A $50 billion merger between Honda Motor and Nissan Motor has been canceled due to uncertainty over the benefits of combining their operations. The move, which aimed to create one of the world’s largest auto groups, was announced in December after Japan’s second- and third-largest automakers began exploring a partnership.
The reversal highlights the growing recognition that sprawling auto alliances may not be the solution for struggling automakers. Traditional manufacturers are facing intense competition from newcomers like Tesla and China’s BYD, which have established a strong lead in electric vehicles and advanced technologies.
Industry experts say that the failed merger is an example of legacy automakers trying to catch up with rapid technological changes rather than embracing innovation. “It was just automakers going back to what they know, rather than embracing change,” said Lucinda Guthrie, head of Mergermarket.
Despite the cancellation, Honda and Nissan will continue to collaborate on software and electrified vehicles. However, previous partnerships between legacy automakers have often struggled, as seen in the case of Ford Motor and Volkswagen’s electric vehicle initiative.
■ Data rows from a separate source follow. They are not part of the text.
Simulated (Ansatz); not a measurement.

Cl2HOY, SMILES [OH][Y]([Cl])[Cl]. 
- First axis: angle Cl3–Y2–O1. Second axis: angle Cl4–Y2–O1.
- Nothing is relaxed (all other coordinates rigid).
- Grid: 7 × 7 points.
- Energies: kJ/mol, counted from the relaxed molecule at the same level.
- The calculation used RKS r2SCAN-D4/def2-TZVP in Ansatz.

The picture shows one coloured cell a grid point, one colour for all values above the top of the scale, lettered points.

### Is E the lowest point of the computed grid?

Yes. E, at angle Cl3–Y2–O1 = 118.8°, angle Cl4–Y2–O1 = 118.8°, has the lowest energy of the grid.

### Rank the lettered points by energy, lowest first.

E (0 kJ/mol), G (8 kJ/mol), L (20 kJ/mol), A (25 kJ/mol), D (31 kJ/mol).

Honda had previously explored a partnership with General Motors, but ultimately decided not to extend their collaboration beyond two electric models. Nissan is restructuring its operations after a significant profit decline, and Honda’s executives were concerned about the company’s financial health.
The cancellation of the merger leaves Nissan exploring new opportunities, including a possible partnership with Taiwanese electronics giant Foxconn. “The pressures they face wouldn’t have changed with the merger,” said Ms. Guthrie. “You either embrace the future or stick with what you know.”